1. Introduction
The protection of policyholder privacy, covering a wide array of stakeholders from individuals to small businesses, privately owned companies, and local government funds, is a critical issue in the contemporary digital era. With the advent of digital data collection and storage, insurance companies, which traditionally rely on detailed individual claim information, are increasingly recognizing the importance of also understanding market-level trends and severities through grouped data analysis. Data vendors and public databases attempt to address this concern by providing data in a summarized or grouped format. Such data treatment necessitates viewing them as independent and identically distributed (i.i.d.) realizations of a random variable, subjected to interval censoring over multiple contiguous intervals. The analysis of grouped sample data has largely depended on
maximum likelihood estimation (MLE). However, MLE can result in models that are overly sensitive to anomalies in the data distribution, such as contamination,
Tukey (
1960), or the presence of disproportionately heavy point masses at specific values, a scenario frequently encountered in the actuarial field, particularly within
payment-per-payment and
payment-per-loss data contexts,
Poudyal et al. (
2023).
The drive for robustness in statistical estimation against the sensitivity/vulnerability of MLE has led to the exploration and establishment of various robust estimation methods across different data scenarios, with the notable exception of grouped data. This gap significantly underlines the fundamental motivation of this scholarly work: to address this gap by introducing an innovative robust estimation approach specifically designed to tackle the distinct challenges associated with the analysis of grouped data.

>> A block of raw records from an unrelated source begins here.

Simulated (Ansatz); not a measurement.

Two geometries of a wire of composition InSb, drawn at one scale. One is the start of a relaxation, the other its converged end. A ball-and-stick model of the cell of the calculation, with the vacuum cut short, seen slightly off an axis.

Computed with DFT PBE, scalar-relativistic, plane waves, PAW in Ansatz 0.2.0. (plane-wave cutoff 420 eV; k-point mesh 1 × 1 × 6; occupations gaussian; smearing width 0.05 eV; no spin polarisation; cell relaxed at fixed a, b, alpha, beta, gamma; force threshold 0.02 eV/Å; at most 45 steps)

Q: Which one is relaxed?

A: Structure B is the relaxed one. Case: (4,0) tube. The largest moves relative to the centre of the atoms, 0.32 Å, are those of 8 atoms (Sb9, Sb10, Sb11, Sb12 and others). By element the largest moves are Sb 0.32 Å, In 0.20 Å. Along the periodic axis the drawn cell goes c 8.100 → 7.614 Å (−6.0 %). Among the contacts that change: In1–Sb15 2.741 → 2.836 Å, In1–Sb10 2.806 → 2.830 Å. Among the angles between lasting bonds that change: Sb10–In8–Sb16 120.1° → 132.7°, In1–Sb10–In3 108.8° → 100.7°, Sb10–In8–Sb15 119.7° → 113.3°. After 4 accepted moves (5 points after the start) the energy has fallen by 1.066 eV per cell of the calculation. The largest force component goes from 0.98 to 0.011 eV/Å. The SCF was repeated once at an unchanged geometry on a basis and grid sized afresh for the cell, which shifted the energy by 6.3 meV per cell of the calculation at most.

Within the domain of robust statistical estimation literature, the broad category of
L-statistics,
Chernoff et al. (
1967), stands out as a comprehensive toolkit, spanning a wide array of robust estimators along with their inferential justification, such as methods of
trimmed moments (MTM) and
winsorized moments (MWM). MTM and MWM approaches have been effectively applied in actuarial loss data scenarios, contingent on the existence of the quantile function for the assumed underlying distribution. Studies by
Brazauskas et al. (
2009);
Zhao et al. (
2018) have, respectively, applied MTM and MWM to datasets with completely observed ground-up actuarial loss severity. In contexts of incomplete actuarial loss data, particularly for
payment-per-payment and
payment-per-loss,
Poudyal (
2021a) and
Poudyal et al. (
2023) have, respectively, implemented MTM and MWM. These investigations have further established that trimming and winsorizing serve as effective strategies for enhancing the robustness of moment estimation in the presence of extreme claims,
Gatti and Wüthrich (
2023). However, the adaptability and applicability of MTM/MWM to situations involving grouped data, especially where the quantile function may be undefined within certain intervals of interest, remain open for investigation. This scholarly work aims to explore this potential, particularly in light of the
Method of Truncated Moments (MTuM), a novel approach introduced by
Poudyal (
2021b) for completely observed ground-up loss datasets, which implements predetermined lower and upper truncation points to effectively manage tail sample observations.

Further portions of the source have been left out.